Trying to use statsmodels.glm with constraints and unable to get (what I think should be) a simple requirement to work...
import numpy as np
import pandas as pd
from statsmodels.tools import add_constant
from statsmodels.formula.api import glm
test = np.array([[10,29,30],[32,26,23],[34,39,46]])
exog = add_constant(test)
y = np.array([11,23,27])
formula = 'y ~ x + q'
formula_df = formula_df = pd.DataFrame({'y' : y,'x':test[:,0],'q':test[:,1],'r':test[:,2],'int':exog[:,3]})
glmm = glm(formula=formula,data=formula_df)
glmm_results = glmm.fit_constrained(constraints='q = 0')
print(glmm_results.summary())
from the docs for fit constraints:
The constraints are of the form R params = q where R is the constraint_matrix and q is the vector of constraint_values.

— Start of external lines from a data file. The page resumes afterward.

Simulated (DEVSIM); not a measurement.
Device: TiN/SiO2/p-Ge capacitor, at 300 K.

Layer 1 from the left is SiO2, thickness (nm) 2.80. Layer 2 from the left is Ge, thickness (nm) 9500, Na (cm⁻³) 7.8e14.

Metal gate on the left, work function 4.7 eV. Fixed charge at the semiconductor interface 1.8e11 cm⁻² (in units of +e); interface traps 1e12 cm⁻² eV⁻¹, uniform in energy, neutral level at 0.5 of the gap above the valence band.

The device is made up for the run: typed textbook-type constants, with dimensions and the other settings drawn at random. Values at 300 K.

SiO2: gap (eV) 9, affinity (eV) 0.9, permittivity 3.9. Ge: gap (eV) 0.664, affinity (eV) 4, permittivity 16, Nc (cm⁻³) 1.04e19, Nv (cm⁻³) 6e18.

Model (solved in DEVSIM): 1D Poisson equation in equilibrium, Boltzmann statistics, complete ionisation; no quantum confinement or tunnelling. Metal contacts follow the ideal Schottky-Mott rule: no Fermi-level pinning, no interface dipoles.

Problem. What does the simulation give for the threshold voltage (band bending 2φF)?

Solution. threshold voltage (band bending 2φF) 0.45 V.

The estimation creates a new model with transformed design matrix, exog, and converts the results back to the original parameterization.
Parameters
constraintsformula expression or tuple
If it is a tuple, then the constraint needs to be given by two arrays (constraint_matrix, constraint_value), i.e. (R, q). Otherwise, the constraints can be given as strings or list of strings. see t_test for details
however, if I try to simply ensure that q is > 0 by changing the constraint to:
glm_results = glmm.fit_constrained(constraints='q > 0')
then i get an unrecognized token error
PatsyError: unrecognized token in constraint
q > 0
^
I've tried '>>' as well. There isn't much documentation I can find for statsmodels and writing constraints beyond what I copy/pasted above. How do I get this to work?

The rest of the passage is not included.